Sample code for Plagiarism Searcher tool

Here's my sample code for a tool to catch blog plagiarism that I described earlier. In retrospect, it was pretty easy to write (under 400 lines!). And edit-and-continue in C# and interceptable exceptions made my development time a lot faster!

The tool currently only works on a single entry, but it could be expanded to iterate over all entries in an entire blog. It's a simple C# console app which:
1. Takes in a source blog entry (via the clipboard) and a set of "author keywords" (via the command line). The keywords are things like the author's name or homepage that would indicate somebody is crediting the author. Ideally, the tool would read in the all the entries from some blog RSS feed instead of doing just 1 entry at a time.
2. breaks the entry up into excerpts (since it's unlikely somebody would plagiarize the entire entry). This also finds matches if they've changed a few characters. For example, perhaps their editing tool automatically changed something such as transforming unicode characters to ansi or transforming emoticons.
3. programmatically uses MSN Search to search for other URLs that includes those excerpts.
4. For each resulting URL, scans that page for any indication of crediting the original author. One simple way is to search the page for a set of "author keywords" provided in step 1. If no such keywords are found, then assume the page is not crediting the author. 

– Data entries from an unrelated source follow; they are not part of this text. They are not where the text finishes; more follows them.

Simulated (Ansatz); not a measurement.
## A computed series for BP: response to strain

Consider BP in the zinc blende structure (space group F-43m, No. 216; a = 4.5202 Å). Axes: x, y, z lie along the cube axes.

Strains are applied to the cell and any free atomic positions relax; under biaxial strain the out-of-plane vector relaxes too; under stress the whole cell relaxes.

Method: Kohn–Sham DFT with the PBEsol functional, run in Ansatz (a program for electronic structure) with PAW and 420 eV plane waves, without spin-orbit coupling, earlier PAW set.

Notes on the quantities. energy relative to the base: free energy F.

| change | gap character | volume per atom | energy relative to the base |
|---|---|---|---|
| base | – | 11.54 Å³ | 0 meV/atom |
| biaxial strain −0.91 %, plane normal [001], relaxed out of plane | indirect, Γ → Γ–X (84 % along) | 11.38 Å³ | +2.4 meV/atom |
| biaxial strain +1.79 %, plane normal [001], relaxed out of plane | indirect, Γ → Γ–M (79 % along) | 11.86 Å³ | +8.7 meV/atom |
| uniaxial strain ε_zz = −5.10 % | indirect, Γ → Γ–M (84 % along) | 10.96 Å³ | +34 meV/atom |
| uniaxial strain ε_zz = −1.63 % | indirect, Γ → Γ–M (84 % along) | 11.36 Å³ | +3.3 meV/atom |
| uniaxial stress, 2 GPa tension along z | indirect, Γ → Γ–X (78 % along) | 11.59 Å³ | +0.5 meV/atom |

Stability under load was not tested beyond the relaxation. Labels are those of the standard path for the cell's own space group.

Offloading even more work to the Search Engine.
In retrospect, I realized after I wrote the tool that step #4 (filtering out urls that credit the author) can be folded into the search step in #3 (finding urls that copy content from the author) by using a sufficiently intelligent query with the NOT and AND keywords. Consider a query like: (NOT link:<author homepage>) AND (NOT <author name>) AND "<some excerpt>". This also has a great advantage in that both step #3 + #4 are using the same copy of the page. This avoids step #3 using a cached version of the page, and then step #4 looking at a totally different version of the page.

As an example, this MSN search query:  "So a debugger would skip over the region between the" looks for all pages that contain that excerpt from this blog post of mine. I tried this MSN search query:
(NOT AND (NOT "Mike Stall") AND "So a debugger would skip over the region between the" which filters out anybody that mentions my name or links back to me.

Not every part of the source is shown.